Dec 31st 2009


World Without Birth

by Brian Caulfield 

The Christmas message is easy to grasp. A child is born. A mother is honored. Gifts are exchanged. Joy to the world! The Catholic Church celebrates it for eight straight days, so today is still, in liturgical terms, Christmas Day.

The message of these eight days offers a simple human story that speaks to every heart in a way unlike other Christian mysteries. Good Friday is ugly and bloody to the eye – as the Mel Gibson movie was careful to point out – and one must look beneath the surface to glean what exactly is Good about it at all. Easter, the central Christian feast, has a joyous but ultimately haloed aura about it that the world nervously covers over with bunnies and bonnets.

The other great feast days –Ascension, Assumption, Immaculate Conception – require a measure of faith to fully appreciate, and are often misunderstood even by people in the pews. Yet Christmas is accessible to all because everyone has been born, and we all love babies. If we know nothing else about the Christian faith, when we see a mother and child in a manger, we understand that this is a story about the hope of humanity.

At least that’s how it’s been till now. Today, even this simple story – mother and child – is being glossed over in our public square. Merry Christmas is replaced by Happy Holidays. Christmas trees are now solstice trees. Crèches are controversial and the Prince of Peace on the town square is the basis for court battles. For fear of offending or appearing too religious, people not only take Christ out of Christmas, they seek to remove the central symbol that for all the A.D. centuries has spoken to the heart of humanity – the mother and the child.

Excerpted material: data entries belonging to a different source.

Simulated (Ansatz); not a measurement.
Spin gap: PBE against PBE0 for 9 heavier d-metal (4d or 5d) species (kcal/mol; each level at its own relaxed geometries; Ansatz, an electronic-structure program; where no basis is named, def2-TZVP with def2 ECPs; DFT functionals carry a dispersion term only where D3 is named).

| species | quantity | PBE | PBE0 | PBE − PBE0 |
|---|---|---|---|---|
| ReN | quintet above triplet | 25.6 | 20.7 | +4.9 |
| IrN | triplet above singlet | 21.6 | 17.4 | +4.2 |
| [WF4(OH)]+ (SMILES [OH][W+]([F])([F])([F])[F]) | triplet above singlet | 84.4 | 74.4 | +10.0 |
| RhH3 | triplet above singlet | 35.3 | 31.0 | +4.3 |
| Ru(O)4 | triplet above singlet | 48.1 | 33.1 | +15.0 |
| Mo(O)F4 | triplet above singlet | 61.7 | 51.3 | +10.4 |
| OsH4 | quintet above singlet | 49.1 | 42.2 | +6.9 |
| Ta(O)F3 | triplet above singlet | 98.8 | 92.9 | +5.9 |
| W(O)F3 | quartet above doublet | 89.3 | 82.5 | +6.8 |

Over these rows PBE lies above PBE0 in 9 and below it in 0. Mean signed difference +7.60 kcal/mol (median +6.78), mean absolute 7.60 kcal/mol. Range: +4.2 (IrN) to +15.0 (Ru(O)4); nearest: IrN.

Could it be that, more than the pressure of political correctness or religious diversity, the driving force to remove the Christmas message comes from the acceptance of abortion?

A profile in the forthcoming January Columbia, the monthly magazine of the Knights of Columbus, reports that the late Jesuit Father Thomas King would make a simple pro-life point: to say that a woman has a right to abortion is to admit that Jesus could have been aborted. More “sophisticated” theologians, no doubt, would consider Father King’s analysis simplistic, but his point stands stark to the mind: abortion strikes at human identity and threatens the hope we hold in our hearts.

There was a pro-life ad more than a decade ago that quoted an African proverb: No one knows who bears the next chief. Designed to appeal to African-Americans, the ad told a universal truth. The hope that any of us have in the future is held in the womb of a woman. A better world begins with the birth of a baby. To admit the necessity of abortion, tragic or otherwise, is to surrender to the sentiment that death is the final answer to the hardship and uncertainty of life. It is, in graphic terms, to grab hope between the serrated claws of a clamp and tear it limb from limb.

Although we know that holy Mary – “full of grace” – would never have aborted her precious child, in a very basic sense, abortion seeks to extinguish the biblical faith that a savior is even possible. No one knows who bears the chief.

Could it be that after 45 million abortions in our country since Roe v. Wade, and the complicity of an untold number of men, that babies are somewhat embarrassing today? Rather than the unrestrained “Joy to the World” that previous ages proclaimed at the birth of any child, could the sight of a newborn today cause ambivalent emotions in the very soul of our culture? Is the Christ Child in some way an inconvenient truth that too many of us don’t know what to do with? Is he the ultimate unplanned pregnancy for our society?

In addition, the almost universal use of contraceptives – some of which cause silent abortions – has changed our thinking and talking about babies. “How many children are you planning?” the newly married couple will be asked at the reception. “Are you finished?” is a common question for someone with two children. Openness to life has been recast as openness to your own life and its possibilities: financial security and career, unhampered sex and perpetual pleasure.

This private mindset leads to social policy – not only to abortion as a back-up for failed contraception, as one Supreme Court decision unfortunately phrased it – but the one-child policy of China and the agenda by some U.N. elites to reduce population to reduce carbon emissions.

If our nation ever succumbs to these policies, we may be able to draw a crooked line back to the battle over the crèche. Only a society that is – unique in our history – unsure of the natural goodness of the birth of a baby could seek to ban the crèche from public view. Only a people unhinged from their past and unsure of their path could object to the images of a mother and child, resting on the grass of a town hall, illumined for all to see against the advance of night.

 


(The views expressed in this column are those of the author and do not necessarily reflect the positions of Headline Bistro or the Knights of Columbus.)